We eat seasonally and locally here, which makes me feel both very virtuous and a little bored. That is often the way with virtue, I find.
Right now, it is the season for artichokes. (And pears.) That's pretty much it. This wouldn't be so bad if we weren't shockingly bad at cooking them (the artichokes, not the pears.) I have no idea what the problem is. We cooked American artichokes with great success in America. Italians cook Italian artichokes with great success in Italy. But so far we are enormous failures at cooking Italian artichokes in our lovely rustic farmhouse kitchen. They end up watery and flavorless.
I keep buying them anyway, mind you, both because they look so fabulous and also because eternal optimism is a hallmark of my character.
We had the same problem back in October when the fabulous porcini mushrooms were everywhere tasting delicious in every recipe in every restaurant and we were incessantly disappointed with them at home.Now there are no porcini mushrooms in sight. Only artichokes. (And pears.) One of the nice things about eating seasonally and locally is that you can be a complete failure at cooking something new every month.

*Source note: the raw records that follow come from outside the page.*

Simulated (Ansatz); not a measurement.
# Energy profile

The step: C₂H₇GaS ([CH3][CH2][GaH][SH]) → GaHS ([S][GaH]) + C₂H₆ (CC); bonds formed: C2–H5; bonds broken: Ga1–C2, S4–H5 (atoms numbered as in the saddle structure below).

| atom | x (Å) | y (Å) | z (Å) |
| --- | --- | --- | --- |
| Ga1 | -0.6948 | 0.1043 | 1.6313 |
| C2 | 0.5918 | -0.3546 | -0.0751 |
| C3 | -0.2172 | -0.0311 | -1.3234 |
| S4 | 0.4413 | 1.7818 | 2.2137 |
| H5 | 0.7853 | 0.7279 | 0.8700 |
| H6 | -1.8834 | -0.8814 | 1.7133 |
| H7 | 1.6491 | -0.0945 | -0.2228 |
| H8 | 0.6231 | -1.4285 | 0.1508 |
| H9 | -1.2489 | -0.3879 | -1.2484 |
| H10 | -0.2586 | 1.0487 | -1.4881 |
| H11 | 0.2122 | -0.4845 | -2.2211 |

I guess there is still also lots of game meat around -- venison and game birds and wild boar. Daniele cooks it all down at the pub. He is a snout-to-tail kind of cook and it's a bit of a gamble to go down to the Workingman's Lunch on weekdays and possibly have some of the best slow-roasted venison in red wine sauce that you have ever put into your mouth, but also just as possibly get a big plate of organ meats. I am sure they are delicious to a person whose imagination is neither as vivid nor as visual as mine.
Our olives are ready to eat now and we've been tucking in. They are packed with flavor and ten or twelve of them in a little dish next to my plate at dinner makes a delightful treat for my palate. At the rate of ten or twelve olives a day, we will use up the olives and run out just in time for the olive harvest in the fall of 2037.